[Personal_archives] personal archives

Archives archives at trinity.utoronto.ca
Tue Oct 28 14:07:33 EDT 2008


Hello all,

Reading the articles I have been struck by the universality of the 
'snapshot' experience, how we all know the rules of picture-taking and 
viewing. First we know that although the picture captures a real moment, 
it is also a projection of an idealized life. Secondly, we know that 
much is hidden - hence the sadness that Barthes refers to and which I 
would argue goes beyond the realization that the subject may be dead.
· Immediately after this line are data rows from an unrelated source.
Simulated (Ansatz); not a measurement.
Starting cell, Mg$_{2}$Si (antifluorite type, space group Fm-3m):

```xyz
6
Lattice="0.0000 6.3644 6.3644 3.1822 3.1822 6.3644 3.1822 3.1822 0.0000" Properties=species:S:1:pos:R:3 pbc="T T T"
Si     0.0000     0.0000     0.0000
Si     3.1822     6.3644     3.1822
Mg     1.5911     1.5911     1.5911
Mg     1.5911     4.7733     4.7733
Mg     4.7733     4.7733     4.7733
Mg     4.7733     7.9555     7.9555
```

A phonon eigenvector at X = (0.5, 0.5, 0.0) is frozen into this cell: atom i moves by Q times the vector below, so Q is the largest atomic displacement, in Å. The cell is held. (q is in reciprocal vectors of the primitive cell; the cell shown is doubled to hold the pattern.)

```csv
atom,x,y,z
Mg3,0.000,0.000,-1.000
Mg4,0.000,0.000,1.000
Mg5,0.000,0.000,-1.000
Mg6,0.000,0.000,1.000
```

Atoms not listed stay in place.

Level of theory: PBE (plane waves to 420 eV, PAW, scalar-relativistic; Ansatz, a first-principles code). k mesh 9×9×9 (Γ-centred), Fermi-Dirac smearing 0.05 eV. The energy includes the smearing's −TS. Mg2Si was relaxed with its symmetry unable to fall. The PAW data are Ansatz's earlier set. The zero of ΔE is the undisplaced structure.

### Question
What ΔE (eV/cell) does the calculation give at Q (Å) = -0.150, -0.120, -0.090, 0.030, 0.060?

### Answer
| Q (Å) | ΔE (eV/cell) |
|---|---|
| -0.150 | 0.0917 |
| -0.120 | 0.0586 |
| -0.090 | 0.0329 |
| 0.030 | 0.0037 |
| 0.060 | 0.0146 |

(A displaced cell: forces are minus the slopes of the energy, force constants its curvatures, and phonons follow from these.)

Chambers refers to the feminine character of snapshot taking and album 
making, and points out that despite this female perspective there are no 
pictures of housework. Taking this one step further, there are also no 
pictures of screaming infants, two-year-olds having a tantrum, sullen 
teen-agers screaming "I hate you!". There are no pictures of sick-beds 
or funerals. The family album or photo collection presents a world 
without pain. Since most of us have personal experience with the 
phenomenon of family albums, we instinctively do not buy into this, and 
realize that the mythology created is unrealistic and to some extent, 
banal. Could the family album be seen as the visual equivalent of the 
Christmas letter?

In an archival context, we find the pictures complemented and completed 
by other elements in a fonds: a file of condolence cards, doctor's 
bills, diaries recording private anguish, letters containing an 
outpouring of emotion. And they are certainly useful, as Catherine 
points out, for identification purposes.

Martha asks the fundamental question: "is everyday photographic 
experience transferrable to art?" I'd argue that it is and that the 
artist has the same mandate as the archivist. The historic photograph on 
its own is nearly meaningless, and thus it requires either 
transformation (by an artist) or contextualization (by an archivist) to 
make it 'real'. It's function during the lifetime of its subjects, and 
perhaps for a generation after, is to follow a path that has been 
tacitly approved by its viewing public. After that, it's fair game for us!

Thanks, Catherine, Martha et al. for making this happen.

Sylvia







----- Original Message ----
From: Alison Nordstrom <anordstrom at geh.org>
To: Personal_archives at mailman.yale.edu
Sent: Tuesday, October 28, 2008 9:40:51 AM
Subject: [Personal_archives] (re-sent) first thoughts of the morning

I’m curious about who’s lurking here. I suspect we have archivists, 
curators and students who may do any number of things in the future. 
Strikes me that we might have very different notions and working 
definitions of “family photograph.” Can we share?

I tend to say various things like “a photograph used in the family as a 
metaphor for that family, an ideological device that defines family, a 
statement both internally directed and externally directed that 
manifests an ideal, a record of a family.”

How do these past uses cling to a photograph ( or group of photographs) 
as it/they moves away from original use?